Spain's borrowing costs surged Thursday as it auctioned 3.75 billion euros ($5 billion) in bonds in the midst of the eurozone debt crisis.
The Treasury managed to raise the full amount targetted but had to offer yields of more than five percent to lure interest in the auction of three-, four- and five-year government bonds, the Bank of Spain said.
Investor appetite for the bonds had been stimulated by the decision of the world's top central banks on Wednesday to pump liquidity into the financial system, said an analyst at Bankinter.
Demand for the bonds amounted to 10.255 billion euros, outstripping supply by almost three to one.
A breakdown of the bond auction showed:
The sale of 1.2 billion euros in three-year bonds was settled with average yields of 5.187 percent, up from 3.639 percent at the previous comparable auction October 6.
The sale of 1.4 billion euros in four-year bonds yielded an average of 5.276 percent, up from 4.045 percent at the previous comparable auction February 3.

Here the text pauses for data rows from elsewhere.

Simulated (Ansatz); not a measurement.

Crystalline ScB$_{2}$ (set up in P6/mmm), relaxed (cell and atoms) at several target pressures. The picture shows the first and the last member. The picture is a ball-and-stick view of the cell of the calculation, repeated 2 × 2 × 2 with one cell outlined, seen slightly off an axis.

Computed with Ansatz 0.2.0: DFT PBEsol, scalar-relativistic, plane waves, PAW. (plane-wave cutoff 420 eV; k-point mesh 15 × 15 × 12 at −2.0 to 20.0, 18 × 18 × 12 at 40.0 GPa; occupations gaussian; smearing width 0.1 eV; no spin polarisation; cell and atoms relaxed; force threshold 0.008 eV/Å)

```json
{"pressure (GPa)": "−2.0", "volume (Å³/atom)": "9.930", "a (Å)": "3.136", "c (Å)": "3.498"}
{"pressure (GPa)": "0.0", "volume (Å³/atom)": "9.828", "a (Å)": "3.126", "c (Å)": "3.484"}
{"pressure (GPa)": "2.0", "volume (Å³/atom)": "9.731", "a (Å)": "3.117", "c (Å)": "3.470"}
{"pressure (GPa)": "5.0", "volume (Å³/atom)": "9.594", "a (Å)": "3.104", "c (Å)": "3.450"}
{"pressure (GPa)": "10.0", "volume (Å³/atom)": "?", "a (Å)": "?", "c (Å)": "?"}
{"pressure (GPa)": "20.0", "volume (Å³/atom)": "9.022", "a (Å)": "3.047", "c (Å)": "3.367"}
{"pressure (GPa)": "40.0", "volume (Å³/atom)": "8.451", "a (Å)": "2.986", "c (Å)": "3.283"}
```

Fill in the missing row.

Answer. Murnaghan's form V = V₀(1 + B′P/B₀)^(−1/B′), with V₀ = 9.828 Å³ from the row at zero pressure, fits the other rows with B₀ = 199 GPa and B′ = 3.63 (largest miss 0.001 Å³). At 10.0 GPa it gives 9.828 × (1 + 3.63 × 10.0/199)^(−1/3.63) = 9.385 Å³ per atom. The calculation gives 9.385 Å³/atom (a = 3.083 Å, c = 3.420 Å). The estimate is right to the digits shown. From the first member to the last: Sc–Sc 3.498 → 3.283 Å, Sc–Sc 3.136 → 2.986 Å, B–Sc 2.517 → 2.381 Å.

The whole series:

The sale of 1.15 billion euros in five-year bonds yielded 5.544 percent, up from 4.782 percent on October 20.
Wednesday's action by the European Central Bank, the US Federal Reserve and central banks in Japan, Britain, Canada and Switzerland lowered the Spanish debt risk premium.
The extra interest rate demanded for Spanish 10-year government debt when compared to safe-haven German debt fell below 4.0 percentage points after the banks' intervention.
Yields offered in the auction were lower than those available on the open market just before the result was announced.